This is contained in a statement by the Minister of Finance and Coordinating Minister of the Economy, Wale Edun, on Friday in Abuja.

According to the minister, the growth in government revenue is due to the reconfiguration and improvement in government finances.

“The government’s determination to mobilise non-oil revenue has consistently delivered impressive results,” Mr Edun said. “For the half-year 2024, non-oil revenue surpassed the revenue in the first half of 2023 by 30 per cent above the 2024 budget target without any increases in taxes.”

Mr Edun said President Bola Tinubu’s administration has been working to manage and reduce the national debt to create better fiscal headroom for economic management.

“In dollar terms, Nigeria’s debt burden has reduced, and the government’s fiscal deficit has improved. Our debt has fallen in dollar terms from 108 billion to $91 billion.

“Additionally, the government has diligently serviced all its loans and obligations with no recourse to ways and means of financing, ‘’ Mr Edun said.

Mr Edun said in 2023, the administration exited the ways and means debt trap due to better management of the fiscal space. He said the federal government did not rely on borrowing from CBN Ways and Means to fund its obligations.

According to Mr Edun, part of the inflationary pressure the country is currently experiencing is a result of the past abuse of ways and means.

He said the federal government paid back the previous N7.3 trillion obligations within a year of Mr Tinubu’s administration.

On debt service to revenue, the minister said the federal government, for decades, had been spending more than half of its revenue on debt servicing to enable it to meet its debt obligations and avert default.

“By the end of June 2023, the federal government spent 97 per cent of total revenue to service debt but has recorded a positive trend in the debt service-to-revenue ratio.

“Currently, the debt service-to-revenue ratio has declined from 97 per cent in the first half of 2023 to 68 per cent in 2024, indicating the government’s strong position in managing its debt obligations,” the minister said.

On the budget deficit, he said it had been a major priority for the economic managers to reduce the budget deficit.

“To achieve this, the federal government, in the last year of the Tinubu administration, improved government revenue collection and blocked a lot of leakages.

“The 2024 budget deficit has moved in the right direction, with a target of 4.1 per cent of gross domestic product (GDP), an improvement from the 6.1 per cent deficit recorded in 2023.

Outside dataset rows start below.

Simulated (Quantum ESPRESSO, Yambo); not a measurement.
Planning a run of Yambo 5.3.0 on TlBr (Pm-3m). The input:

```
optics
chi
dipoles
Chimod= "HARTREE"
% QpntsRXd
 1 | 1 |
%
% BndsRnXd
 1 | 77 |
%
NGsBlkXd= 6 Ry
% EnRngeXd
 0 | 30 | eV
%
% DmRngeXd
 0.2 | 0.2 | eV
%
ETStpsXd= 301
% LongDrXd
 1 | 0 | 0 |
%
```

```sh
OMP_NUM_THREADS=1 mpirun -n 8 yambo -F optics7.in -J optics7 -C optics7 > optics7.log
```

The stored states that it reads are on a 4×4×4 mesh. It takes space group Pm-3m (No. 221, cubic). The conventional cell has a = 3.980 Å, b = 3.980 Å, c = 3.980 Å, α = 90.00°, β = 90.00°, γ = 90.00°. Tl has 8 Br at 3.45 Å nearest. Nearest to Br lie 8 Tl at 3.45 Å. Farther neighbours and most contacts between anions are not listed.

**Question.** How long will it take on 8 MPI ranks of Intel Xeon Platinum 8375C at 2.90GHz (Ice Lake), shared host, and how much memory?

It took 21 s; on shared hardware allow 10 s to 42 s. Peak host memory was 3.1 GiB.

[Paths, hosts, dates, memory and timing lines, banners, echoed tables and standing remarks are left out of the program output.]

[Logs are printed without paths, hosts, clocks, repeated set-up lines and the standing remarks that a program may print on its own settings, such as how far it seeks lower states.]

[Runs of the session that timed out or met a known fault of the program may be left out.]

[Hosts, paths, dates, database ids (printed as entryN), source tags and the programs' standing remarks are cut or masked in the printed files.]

“On an annualised basis, we are at 4.4 per cent, so you can see we are effectively close to the budgetary target,” Mr Edun said.

The minister said the government’s efforts to attract more foreign inflows into the economy had yielded good outcomes and expressed its commitment to continue the reforms and improve the business environment.

Mr Edun underscored the government’s efforts to attract foreign inflows, including implementing the national single window project, which he said would generate $2.7 billion annually in economic benefits.

He said, “The government’s accelerated stabilisation and advancement plan has already attracted $500 million in investment in the gas sector.”

The minister said the government had implemented several initiatives and interventions to address the current high cost of living and bring relief to the masses.

Mr Edun said this included a strategic input programme to increase food supply and a pivot to compressed natural gas (CNG) fuel for mass transit vehicles.

He said the government was also providing lower-cost financing for the manufacturing industry and production.

The minister sympathised with Nigerians for the current hardship, which he also noted would soon disappear.

He expressed optimism that inflation, despite being “quite sticky at the moment,” would decelerate and come down due to the government’s commitments and actions.

“Clearly, as part of the reform programme, on the monetary side, monetary policy has been tightened.

“The CBN has been proactive in adjusting the monetary policy rate to address inflation head-on, which is in line with its legal mandate,” he said.